P1990:2, 185:2.6 It was a few hours previously, shortly before midnight and after he had granted permission to use Roman soldiers in effecting the secret arrest of Jesus, that Pilate had heard further concerning Jesus and his teaching from his wife, Claudia, who was a partial convert to Judaism, and who later on became a full-fledged believer in Jesus' gospel.
P1990:3, 185:2.7 Pilate would have liked to postpone this hearing, but he saw the Jewish leaders were determined to proceed with the case. He knew that this was not only the forenoon of preparation for the Passover, but that this day, being Friday, was also the preparation day for the Jewish Sabbath of rest and worship.
P1990:4, 185:2.8 Pilate, being keenly sensitive to the disrespectful manner of the approach of these Jews, was not willing to comply with their demands that Jesus be sentenced to death without a trial. When, therefore, he had waited a few moments for them to present their charges against the prisoner, he turned to them and said: "I will not sentence this man to death without a trial; neither will I consent to examine him until you have presented your charges against him in writing."
P1990:5, 185:2.9 When the high priest and the others heard Pilate say this, they signaled to the clerk of the court, who then handed to Pilate the written charges against Jesus. And these charges were:
P1990:6, 185:2.10 "We find in the Sanhedrist tribunal that this man is an evildoer and a disturber of our nation in that he is guilty of:
"1. Perverting our nation and stirring up our people to rebellion.
"2. Forbidding the people to pay tribute to Caesar.
"3. Calling himself the king of the Jews and teaching the founding of a new kingdom."
P1990:10, 185:2.11 Jesus had not been regularly tried nor legally convicted on any of these charges. He did not even hear these charges when first stated, but Pilate had him brought from the praetorium, where he was in the keeping of the guards, and he insisted that these charges be repeated in Jesus' hearing.
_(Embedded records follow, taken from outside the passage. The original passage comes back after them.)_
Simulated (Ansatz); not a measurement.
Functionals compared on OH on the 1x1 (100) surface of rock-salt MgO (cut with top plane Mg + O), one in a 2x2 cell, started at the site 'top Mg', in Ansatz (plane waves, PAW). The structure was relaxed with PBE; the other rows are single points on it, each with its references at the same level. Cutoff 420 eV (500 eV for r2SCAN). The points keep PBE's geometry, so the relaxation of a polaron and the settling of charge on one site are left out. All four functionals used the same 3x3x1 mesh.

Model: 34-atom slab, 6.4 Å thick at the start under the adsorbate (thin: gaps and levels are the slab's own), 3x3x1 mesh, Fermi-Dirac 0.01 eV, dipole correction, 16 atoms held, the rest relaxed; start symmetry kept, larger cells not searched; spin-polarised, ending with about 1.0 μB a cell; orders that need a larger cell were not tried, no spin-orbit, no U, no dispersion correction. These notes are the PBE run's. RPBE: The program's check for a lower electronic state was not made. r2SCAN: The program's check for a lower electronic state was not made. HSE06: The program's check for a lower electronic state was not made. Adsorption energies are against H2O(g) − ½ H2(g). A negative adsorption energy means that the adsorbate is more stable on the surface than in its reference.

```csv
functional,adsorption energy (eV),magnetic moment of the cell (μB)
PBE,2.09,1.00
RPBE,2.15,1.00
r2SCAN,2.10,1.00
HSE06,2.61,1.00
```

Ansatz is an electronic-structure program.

P1990:11, 185:2.12 When Jesus heard these accusations, he well knew that he had not been heard on these matters before the Jewish court, and so did John Zebedee and his accusers, but he made no reply to their false charges. Even when Pilate bade him answer his accusers, he opened not his mouth. Pilate was so astonished at the unfairness of the whole proceeding and so impressed by Jesus' silent and masterly bearing that he decided to take the prisoner inside the hall and examine him privately.
P1990:12, 185:2.13 Pilate was confused in mind, fearful of the Jews in his heart, and mightily stirred in his spirit by the spectacle of Jesus' standing there in majesty before his bloodthirsty accusers and gazing down on them, not in silent contempt, but with an expression of genuine pity and sorrowful affection.